Detailed help concerning the use of each of the commands in the menu above may be displayed by entering "help command", where "command" is one of those listed above. Rather than getting bogged down in details here, simply run the help command on each of the commands above. Note that many commands have multiple options so as to avoid the proliferation of command names.

Command output may be piped to external commands or redirected to files. Enter "help output" for details.

The command line history mechanism allows for command-line recall and command-line editing. Input files containing a set of crash commands may be substituted for command-line input. Enter "help input" for details.

Note that a .crashrc file (or .rc if the name has been changed), may contain any number of "set" or "alias" commands -- see the help pages on those two commands for details.

Lastly, if a command is entered that is not recognized, it is checked against the kernel's list of variables, structure, union or typedef names, and if found, the command is passed to "p", "struct", "union" or "whatis". That being the case, as long as a kernel variable/structure/union name is different than any of the current commands.

(1) A kernel variable can be dumped by simply entering its name:

  crash> init_mm
  init_mm = $2 = {
    mmap = 0xc022d540, 
    mmap_avl = 0x0, 
    mmap_cache = 0x0, 
    pgd = 0xc0101000, 
    count = {
      counter = 0x6
    }, 
    map_count = 0x1, 
    mmap_sem = {
      count = {
        counter = 0x1
      }, 
      waking = 0x0, 
      wait = 0x0
    }, 
    context = 0x0, 
    start_code = 0xc0000000, 
    end_code = 0xc022b4c8,
    end_data = c0250388,
    ...

(2) A structure or can be dumped simply by entering its name and address:

  crash> vm_area_struct c5ba3910
  struct vm_area_struct {
    vm_mm = 0xc3ae3210, 
    vm_start = 0x821b000, 
    vm_end = 0x8692000, 
    vm_next = 0xc5ba3890, 
    vm_page_prot = {
      pgprot = 0x25
    }, 
    vm_flags = 0x77, 
    vm_avl_height = 0x4, 
    vm_avl_left = 0xc0499540, 
    vm_avl_right = 0xc0499f40, 
    vm_next_share = 0xc04993c0, 
    vm_pprev_share = 0xc0499060, 
    vm_ops = 0x0, 
    vm_offset = 0x0, 
    vm_file = 0x0, 
    vm_pte = 0x0
  }

The crash utility has been designed to facilitate the task of adding new commands. New commands may be permanently compiled into the crash executable, or dynamically added during runtime using shared object files.

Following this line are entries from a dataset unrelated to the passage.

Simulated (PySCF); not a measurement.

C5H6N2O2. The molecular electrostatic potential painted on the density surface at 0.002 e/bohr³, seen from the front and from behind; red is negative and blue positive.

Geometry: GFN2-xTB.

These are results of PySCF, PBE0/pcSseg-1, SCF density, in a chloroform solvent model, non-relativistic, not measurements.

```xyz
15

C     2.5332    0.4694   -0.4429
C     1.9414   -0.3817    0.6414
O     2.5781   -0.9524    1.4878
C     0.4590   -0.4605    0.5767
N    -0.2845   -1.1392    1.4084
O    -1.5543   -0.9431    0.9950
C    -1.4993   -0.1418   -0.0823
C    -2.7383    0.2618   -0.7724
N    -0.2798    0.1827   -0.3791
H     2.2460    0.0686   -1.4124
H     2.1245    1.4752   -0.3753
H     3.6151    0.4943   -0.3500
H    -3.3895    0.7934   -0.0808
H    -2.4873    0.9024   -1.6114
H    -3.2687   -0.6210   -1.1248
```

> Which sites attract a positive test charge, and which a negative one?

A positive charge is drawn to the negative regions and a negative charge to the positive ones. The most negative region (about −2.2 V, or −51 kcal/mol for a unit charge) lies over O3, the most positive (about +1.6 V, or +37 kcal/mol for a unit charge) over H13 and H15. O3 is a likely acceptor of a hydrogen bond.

To permanently add a new command to the crash executable's menu:

1. For a command named "xxx", put a reference to cmd_xxx() in defs.h.

2. Add cmd_xxx into the base_command_table[] array in global_data.c. 

3. Write cmd_xxx(), putting it in one of the appropriate files.  Look at 
   the other commands for guidance on getting symbolic data, reading
   memory, displaying data, etc...

4. Recompile and run.

Note that while the initial compile of crash, which configures and compiles the gdb module, takes several minutes, subsequent re-compiles to do such things as add new commands or fix bugs just takes a few seconds.

Alternatively, you can create shared object library files consisting of crash command extensions, that can be dynamically linked into the crash executable during runtime or during initialization. This will allow the same shared object to be used with subsequent crash releases without having to re-merge the command's code into each new set of crash sources. The dynamically linked-in commands will automatically show up in the crash help menu. For details, enter "help extend" during runtime, or enter "crash -h extend" from the shell command line.